Two objections have been urged by the defendant’s counsel to the plaintiff’s right of action, upon the facts proved at the trial. The first is, that there is no sufficient evidence of the plaintiffs’ acceptance of their act or charter of incorporation, granted in 1803, or of their legal organization according to the provision of that act, or of their acceptance, of the additional act of 1819, c. 73. The second objection is, that the note in suit was given without consideration, and was obtained from the defendant by the misrepresentations of the plaintiffs’ agent.

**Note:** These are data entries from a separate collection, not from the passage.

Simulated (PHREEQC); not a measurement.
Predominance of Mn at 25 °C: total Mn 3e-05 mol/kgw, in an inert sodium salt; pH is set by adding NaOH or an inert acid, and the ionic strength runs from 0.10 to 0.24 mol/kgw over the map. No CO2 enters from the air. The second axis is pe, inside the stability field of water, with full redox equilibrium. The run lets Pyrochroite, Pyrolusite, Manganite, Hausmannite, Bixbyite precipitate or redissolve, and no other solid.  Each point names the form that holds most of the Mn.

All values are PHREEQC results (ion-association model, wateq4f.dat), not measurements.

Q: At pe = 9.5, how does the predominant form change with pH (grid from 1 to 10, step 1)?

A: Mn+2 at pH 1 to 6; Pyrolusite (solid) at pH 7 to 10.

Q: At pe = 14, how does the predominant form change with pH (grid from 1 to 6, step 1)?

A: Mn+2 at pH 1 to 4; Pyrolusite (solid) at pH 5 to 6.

As to the first objection, it is true that it does not appear by the records of the society that the act of incorporation has been accepted by an express vote to that effect; nor does it appear in what manner the first meeting of the corporation was called : But the presumptive proof, both of the acceptance of the act of incorporation, and of the legal organization of the society, is exceedingly strong, and quite as satisfactory as direct evidence. That such presumptive evidence is admissible and proper is fully maintained by the decisions in Dedham, Bank v. Chickering, 3 Pick. 335, and in Bank of U. States v. Dandridge, 12 Wheat. 71, and by the numerous authorities cited in the latter case. By these authorities it is now well settled, whatever may have been the ancient doctrine as to corporations, that as the acts of private persons, even of the most solemn nature, may, be presumed, or proved by presumptive evidence ; so as to the acts of a corporation, if they cannot be reasonably accounted for but on the supposition of other acts done to make them legally operative and binding, they are presumptive proofs of such other acts. Thus, as deeds and grants to private persons, which are beneficial to them, are presumed to have been accepted, so also may the acceptance of an act or charter of incorporation, beneficial to the corporation, be presumed, for the like reason. And a long lapse of time, and the continued exercise of the corporate powers granted to a corporation, sufficiently justify the presumption of the acceptance of the *138charter. So if a particular charter is applied for, and it is granted, the acceptance may be presumed from such previous application. All these grounds of presumption seem to concur in the present case ; and we think, therefore, that the presumptive proofs of the acceptance of the act of incorporation, and the organization of the society, are full and satisfactory.
We think also that there is no ground on which the second objection can be supported. . By a vote of the corporation, any person might become a member thereof, by paying to the treasurer the sum of $ 5, and should thereby be entitled to all privileges and benefits, as such, without any further assessment whatever. And it was proved that the note in suit was given on the representation by the plaintiffs’ agent to the defendant, that by giving said note he would become a member of said corporation ; and that the note so given would become a part of a fund which the corporation wished, in order to entitle them to certain privileges as an agricultural society. This representation was true ; it appearing that the note was received in payment of the sum required to be paid according to said vote. This was a good and legal consideration for the note. The case of the Hibernia Turnpike Road v. Henderson, 8 S. & R. 219, is not applicable. In that case, the act of incorporation required that every subscriber for stock should, previous to the time of subscription, pay $ 5 for each share subscribed. No such sum was paid by the defendant in that case, nor was any note or security given therefor ; and the case was decided on the illegality of the transaction. In the present case, there was nothing illegal in the transaction. The note was given bona fide, and being received in payment of the sum required to be paid, by the vote of the corporation, to entitle the defendant to become a member thereof, it was a substantial compliance with the said vote, and was equivalent to the payment of $ 5 in money.
Judgment for the plaintiffs.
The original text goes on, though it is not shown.